Tuesday Music Review

By londonist_mark Last edited 232 months ago

Last Updated 31 August 2005

Tuesday Music Review
bloc_party.jpg

Bloc Party - Silent Alarm Remixed

The bank holiday took a little longer than expected, hence the late delivery of your friendly neighbourhood album review slot. So without further ado...

Remix albums are a strange beast that sits in a pen marked Fans And Purists Only. They either tend to be an environmentally unfriendly waste of paper and plastic full of blips, beats and other such noises never intended to be heard over the purity of the original material or at best a collection of B-Sides with the occasional gem. Silent Alarm Remixed for the most part falls firmly in the latter category. At worst it follows standard remix procedurees: add odd sounds and beats, cut up the vocals, repeat significant lines and occasionally smother the entire thing in a layer of fuzz. All well and good but what's the point? Bloc Party's quirky perky guitar pop has sat nicely enough in itself to warrant success on their own terms and this has little more to say about who they are or where they're coming from.

Highlights are the Engineers' sparse and moody working of Blue Light, M83's blissed out reworking of The Pioneers in a Pink Floyd vein, Nick Zinner (of the Yeah Yeah Yeahs)'s eerie half whispered Compliments and especially Four Tet's version of So Here We Are that manges to make the entire track sound like the opening moments of Where The Streets Have No Name with additional oddness and is actually quite beautiful in its own right.

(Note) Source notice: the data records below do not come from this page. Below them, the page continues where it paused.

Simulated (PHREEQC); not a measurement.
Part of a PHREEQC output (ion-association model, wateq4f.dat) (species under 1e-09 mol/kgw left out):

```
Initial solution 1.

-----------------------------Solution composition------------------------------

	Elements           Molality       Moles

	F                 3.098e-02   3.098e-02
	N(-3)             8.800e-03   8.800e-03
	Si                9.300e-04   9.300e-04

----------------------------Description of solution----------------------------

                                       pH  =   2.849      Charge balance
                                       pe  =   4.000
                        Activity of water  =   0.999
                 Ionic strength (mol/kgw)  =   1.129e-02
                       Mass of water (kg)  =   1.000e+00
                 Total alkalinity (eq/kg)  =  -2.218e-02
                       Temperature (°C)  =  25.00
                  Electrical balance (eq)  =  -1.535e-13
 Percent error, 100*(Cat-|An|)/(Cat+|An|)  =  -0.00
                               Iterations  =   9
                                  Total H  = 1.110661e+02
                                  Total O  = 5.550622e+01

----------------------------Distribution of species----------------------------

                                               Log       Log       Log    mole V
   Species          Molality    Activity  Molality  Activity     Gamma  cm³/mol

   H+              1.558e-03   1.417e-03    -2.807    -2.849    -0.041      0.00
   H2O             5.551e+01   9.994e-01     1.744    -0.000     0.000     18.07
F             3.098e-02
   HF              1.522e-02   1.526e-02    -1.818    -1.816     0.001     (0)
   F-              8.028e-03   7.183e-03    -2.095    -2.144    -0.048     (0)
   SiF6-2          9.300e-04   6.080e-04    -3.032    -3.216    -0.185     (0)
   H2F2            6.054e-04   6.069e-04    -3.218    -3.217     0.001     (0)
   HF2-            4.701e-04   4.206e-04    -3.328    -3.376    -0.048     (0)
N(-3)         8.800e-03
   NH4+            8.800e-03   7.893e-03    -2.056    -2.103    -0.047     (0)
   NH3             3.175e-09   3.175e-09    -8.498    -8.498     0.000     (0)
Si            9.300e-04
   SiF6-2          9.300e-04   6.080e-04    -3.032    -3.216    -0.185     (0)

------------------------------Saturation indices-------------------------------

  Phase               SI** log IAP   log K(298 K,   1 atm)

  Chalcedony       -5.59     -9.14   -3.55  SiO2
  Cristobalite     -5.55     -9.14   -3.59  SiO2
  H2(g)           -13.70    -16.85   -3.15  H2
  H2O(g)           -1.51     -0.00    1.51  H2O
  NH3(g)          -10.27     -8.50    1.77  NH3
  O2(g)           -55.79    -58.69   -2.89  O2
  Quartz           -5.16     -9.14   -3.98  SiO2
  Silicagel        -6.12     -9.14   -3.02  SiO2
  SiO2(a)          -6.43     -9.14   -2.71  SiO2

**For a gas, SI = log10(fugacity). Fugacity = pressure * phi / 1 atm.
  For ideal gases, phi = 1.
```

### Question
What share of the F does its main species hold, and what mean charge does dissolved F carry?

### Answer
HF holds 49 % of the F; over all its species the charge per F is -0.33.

Anyway, whatever. You can listen to it here

maiden.jpg

Iron Maiden - Death On The Road

If remix albums are one anomaly then live albums are another. If it hadn't been for Heavy Metal, live albums, if not would never have existed, would certainly have died a death in the mid '70s. They can at best showcase a band blazing away on stage but will never capture the full feeling of getting all hot and sweaty and stomped on down the front. If you're looking for an introduction to a band then a greatest hits package will usually suffice. Otherwise chances are you weren't there so it's purely to complete the collection.

Iron Maiden are the undisputed Kings of the live album, they now have eight to their name, this one recorded in Germany in 2003 on their Dance Of Death tour. Veering between their greatest pop moment, Can I Play With Madness through to later classics such as Fear Of The Dark. There's little between songs banter, lots of Scream for me Dortmund and a quite obviously mammoth and fanatical crowd. The band are on great form, Bruce Dickinson's voice is as powerful as ever and the holy trinity of The Trooper, Number Of The Beast and Run To The Hills are all there alongside the epic magnificence of Hallowed Be Thy Name.

If you're not a fan you probably won't touch this with a crate of Sharon Osbourne's eggs and if you are looking for the definitive Maiden live outing then you should rush out immmediatley and buy the DVD of Live After Death

dcfc.jpg

Death Cab For Cutie - Plans

The 6th release and major (Atlantic) debut for Benjamin Gibbard's Washington State quartet, taking their name form a track by the Bonzo Dog Doo-Dah Band is a generally gentle slice of autumnal indie pop-rock that chugs along nicely in a kind of non-threatening down tempo Teenage Fanclub vein occasionally looking to the current crop of 'epic' Brit piano / guitar bands for a nod in the odd chorus direction.

All in all it's a decent enough album that could perhaps of benefitted form a little more crunch and substance. Even so, opener Marching Bands of Manhattan is a beautiful slice of epic, building pop, gently chugging guitars and soaring keyboards, Soul Meets Body adds a New Order in Converse All Stars beat, and Crooked Teeth chimes along in a manner familiar to those who own the Thirteen Senses album. What Sarah Said is a more directly American cookie of light indie balanced against the dark country acoustic of I Will Follow You Into The Dark to show that they've done more with their time off than assimilate the odd soaring moments from Doves.

fear_factory.jpg

Fear Factory - Transgression

What can be said about industrial thrash metal band Fear Factory's seventh album? Well it's generally pissed at the world and goes thuddery thuddery GGGRRAAAAARRRRGGGGHHHHHH a whole bunch before we get to the ballad and then it gets a little melodic with Supernova and its poppy Foo Fighters chorus. There's a cover of Killing Joke's Millenium done in the style of Metallica and a cover of U2's I Will Follow done in the style of U2, thereby making it one of the more pointless things we've heard for a while.

Should you so wish then check it out here.

Album of the week then goes to Death Cab For Cutie. See you back here on Monday for whatever's next.